The comment specific to housing read thus: "House price inflation in Auckland remains a financial stability risk. There are signs that the rate of increase may be moderating, but it is too early to tell. House price pressures have been building in some other regions."
Care needs to be taken not to read too much into bald statements. But the fact that the RBNZ has made such statements, bald as they may be, is that there is a context to them, a reason for making the statement. I take the comments about the Auckland market to suggest that the RBNZ is not yet confident that measures it put in place in November are having sufficient impact. In fact, I would go further and suggest that perhaps the RBNZ's already believing that those measure are NOT going to do the job. New figures issued by RBNZ later in the day might tend to bear that out. The second comment about "other regions" I definitely take as a sign that the RBNZ's getting ready already to reverse its decision ease the "speed limit" on high loan to value lending in non-Auckland parts of the country.
The big question therefore for me regarding Wheeler's speech next week is whether he will wade into these housing related issues - and point toward what the RBNZ might do. Is the RBNZ ready to play its hand yet? If it is not next week then it can't be too far away.
We know that Treasury is keen on debt-to-income ratios and that the RBNZ's gathering information on them. It could be that these are going to be introduced rather sooner than anybody thought. If the RBNZ feels it might be forced to start cutting rates in June, then would it want to look at the very least at getting a framework for introduction of loan-to-income ratios set up by then?
I get the distinct impression the RBNZ had set its line in the sand that it didn't want to cross - namely a base OCR of 2.5% - and that now that's likely to be breached it wants more comfort about how to cool the housing market.
So, this is the trade-off we are looking at this year. If interest rates are going to have to give, then the housing market is going to have to give too. Watch this space.
21 Comments
I think there is evidence of an auckland slow down, some (westpac) even saying its more abrupt than intended. The reinz index data is showing prices falling 5% + in a matter of months (oct, nov), they would not want this to continue or else your looking at 30% price falls over a 12 month period.

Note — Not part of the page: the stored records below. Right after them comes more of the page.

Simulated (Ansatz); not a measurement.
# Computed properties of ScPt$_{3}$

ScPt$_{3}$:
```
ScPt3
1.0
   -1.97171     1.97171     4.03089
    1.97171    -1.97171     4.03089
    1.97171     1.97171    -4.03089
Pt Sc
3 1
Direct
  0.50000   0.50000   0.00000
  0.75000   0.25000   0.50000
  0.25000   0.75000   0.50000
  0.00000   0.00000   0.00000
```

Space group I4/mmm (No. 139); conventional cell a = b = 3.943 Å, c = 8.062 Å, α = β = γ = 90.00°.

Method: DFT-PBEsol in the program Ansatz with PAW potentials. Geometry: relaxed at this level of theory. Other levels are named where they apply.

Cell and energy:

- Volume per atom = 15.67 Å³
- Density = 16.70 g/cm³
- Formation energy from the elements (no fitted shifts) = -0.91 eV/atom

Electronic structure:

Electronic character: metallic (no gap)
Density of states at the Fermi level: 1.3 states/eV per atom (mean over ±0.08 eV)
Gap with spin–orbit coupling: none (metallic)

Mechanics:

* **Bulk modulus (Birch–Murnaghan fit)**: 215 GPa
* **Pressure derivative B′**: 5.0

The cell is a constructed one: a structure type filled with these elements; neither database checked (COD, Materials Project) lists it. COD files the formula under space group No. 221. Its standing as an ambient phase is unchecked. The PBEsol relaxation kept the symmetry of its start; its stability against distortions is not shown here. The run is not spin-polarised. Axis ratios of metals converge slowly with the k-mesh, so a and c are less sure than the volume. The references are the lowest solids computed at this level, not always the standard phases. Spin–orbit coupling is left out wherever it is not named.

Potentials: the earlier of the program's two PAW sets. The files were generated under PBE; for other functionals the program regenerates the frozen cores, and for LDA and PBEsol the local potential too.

I think this will also stop regional price rises in tracks also as cashed up aucklanders hold off expanding into the regions, and news articles on falling auckland prices give local regional buyers an excuse to hold off despite very tempting mortgage rates
I was in Sydney last week and was told the average house price there had dropped by 3% in the last month.
They had the same house buying frenzy from investors as we did.
Their housing boom started about 6 months before ours. Many investors who bought over there in the last 6 months are starting to realise they have made a mistake and will loose money.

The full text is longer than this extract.